Citrus Circuits wins Utah Regional, gears up for competition season

Citrus Circuits’ Pomelo Pummeler was also last year’s robot and a three-time regional winner in 2016.

By Juju Miyamoto & Morgan Kong,
BlueDevilHUB.com Staff–

The Davis High robotics club, Citrus Circuits, just returned a 45-member team from its first regional competition of the year in Utah. The “Pomelo Pummeler” beat 51 competeting robots to name Davis Regional Winners. This victory secured a spot for the team at the FIRST Championship in Houston, Texas that will take place in April.

Citrus Circuits also received the Quality Award for the high-caliber design of its robot at the competition, which lasted from Feb. 28 to March 3.

At competitions, the Pomelo Pummeler is placed on a team with two other robots and competes against other teams of three, or alliances. These alliances are randomly selected the day before each competition.

This season’s game, “Power-up,” involves picking up and stacking cube-like crates at various heights.

The nuts and bolts of robotics

While other high schoolers are busy at sports practice or studying at home, Citrus Circuits members are in rooms M-1 and M-2, working hard on a prototype in preparation for competition season.

“Can I go through, Livy?” says sophomore Asha Khan as she waits to cross the fenced-off patch of multicolored carpet where Livy Taylor, a freshman at Holmes Junior High, tests last year’s robot.

When Taylor gives her assent, Khan steps over the knee-high wooden barrier that blocks off the center of the room and makes her way across.

Since Jan. 6, the entire club has been coming to school from 9 a.m. to 5 p.m. every weekend and any three-day weekend it gets, in addition to the regular hours they put in from 6:30 p.m. to 9 p.m. each Wednesday and Thursday.

The club is given about an hour’s break at 12 p.m. for lunch, and is fed by parent volunteers who bring food ranging from hamburgers to chinese food. Members also snack on fruits, cookies, crackers and assorted gummy candies.

Junior Sam Sands, who works on the robot’s design for the mechanical team, will even go in for a few hours after school.

Preparation began in the off-season with summer projects to help with the prototype process. In the fall, sub teams are trained to deal and work with programming and other tools to do with robotics.

And while the team is on schedule, the business and media subsection is ahead of the game.

Jack Drigger, a freshman at Holmes Junior High, explains what the media team does and how it is preparing for regionals.

      1. Robotics media team: Jack Drigger

The team does not fall short of sponsors.

At around $18,000 a year, UC Davis pays for all the club’s competition fees. Various schools and colleges pay the Citrus Circuits $15,000-20,000 a year. InVideo, a software company, contributes up to $10,000 a year.

The team is also sponsored by Schilling Robotics with $10,000 a year, as well as other corporate sponsors. The Davis Joint Unified School District funds the club as well as the parents of the students with a third of the $200,000 budget.

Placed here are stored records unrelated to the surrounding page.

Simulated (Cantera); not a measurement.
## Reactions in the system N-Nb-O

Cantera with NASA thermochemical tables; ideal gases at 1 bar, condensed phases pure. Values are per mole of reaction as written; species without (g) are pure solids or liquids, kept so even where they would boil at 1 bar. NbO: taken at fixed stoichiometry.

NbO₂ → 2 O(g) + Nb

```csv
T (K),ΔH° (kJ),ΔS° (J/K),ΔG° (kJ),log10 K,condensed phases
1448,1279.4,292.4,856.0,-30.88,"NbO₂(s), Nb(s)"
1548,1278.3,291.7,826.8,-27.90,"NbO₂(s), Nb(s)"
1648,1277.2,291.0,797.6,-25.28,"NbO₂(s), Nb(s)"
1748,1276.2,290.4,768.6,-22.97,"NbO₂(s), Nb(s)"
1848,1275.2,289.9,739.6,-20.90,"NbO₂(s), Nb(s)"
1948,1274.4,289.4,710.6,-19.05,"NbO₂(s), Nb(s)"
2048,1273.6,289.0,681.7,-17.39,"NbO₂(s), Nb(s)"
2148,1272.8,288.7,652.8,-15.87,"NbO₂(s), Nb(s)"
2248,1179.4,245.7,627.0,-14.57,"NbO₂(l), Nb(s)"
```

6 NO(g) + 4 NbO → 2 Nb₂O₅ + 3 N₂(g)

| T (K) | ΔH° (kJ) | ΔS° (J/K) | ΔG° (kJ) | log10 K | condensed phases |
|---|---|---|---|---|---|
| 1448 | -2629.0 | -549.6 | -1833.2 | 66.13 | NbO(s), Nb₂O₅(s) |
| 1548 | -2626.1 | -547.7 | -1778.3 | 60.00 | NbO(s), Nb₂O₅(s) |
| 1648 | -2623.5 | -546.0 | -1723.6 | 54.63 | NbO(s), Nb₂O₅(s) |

Previous Citrus Circuits accomplishments

Club adviser Stephen Harvey stands in M-01. Harvey attributes the club’s success to its hardworking student members.

The Pomelo Pummeler came in second place in the Houston World Championship in 2017. The year before that, Citrus Circuits had won first place for its robot, Adrian.

“The biggest thing we do to prepare for competition is building the robot,” sophomore Caroline Korinke said.

Korinke is on the team’s business and media sub team, and mainly updates the build blog to keep track of the robot’s progress.

Citrus Circuits is the first team to make it to the semifinals or finals of the world championships five years in a row.

In 2015, the team won all three regional competitions and the world championships. They won all three regional competitions again in 2016 and made it to the semifinals of the world championships.

Victories like that take preparation and time.

“Competitively we’ve worked really hard to become as good as we can and building […] a world class robot each year,” math and robotics teacher Stephen Harvey said.

Guided by its team captain, senior Amanda Liu, the club works tirelessly to build the robot in time for the upcoming season.  According to Harvey, who is the club’s adviser, the students are the backbone and heart of the Citrus Circuits team.

      2. Stephen Harvey on how Citrus Circuits runs

The entire team will be able to attend the Sacramento Regional from March 21 to March 24 at UC Davis.

The Central Valley Regional, which will also have a travel team of 45, occurs from April 4 to April 7.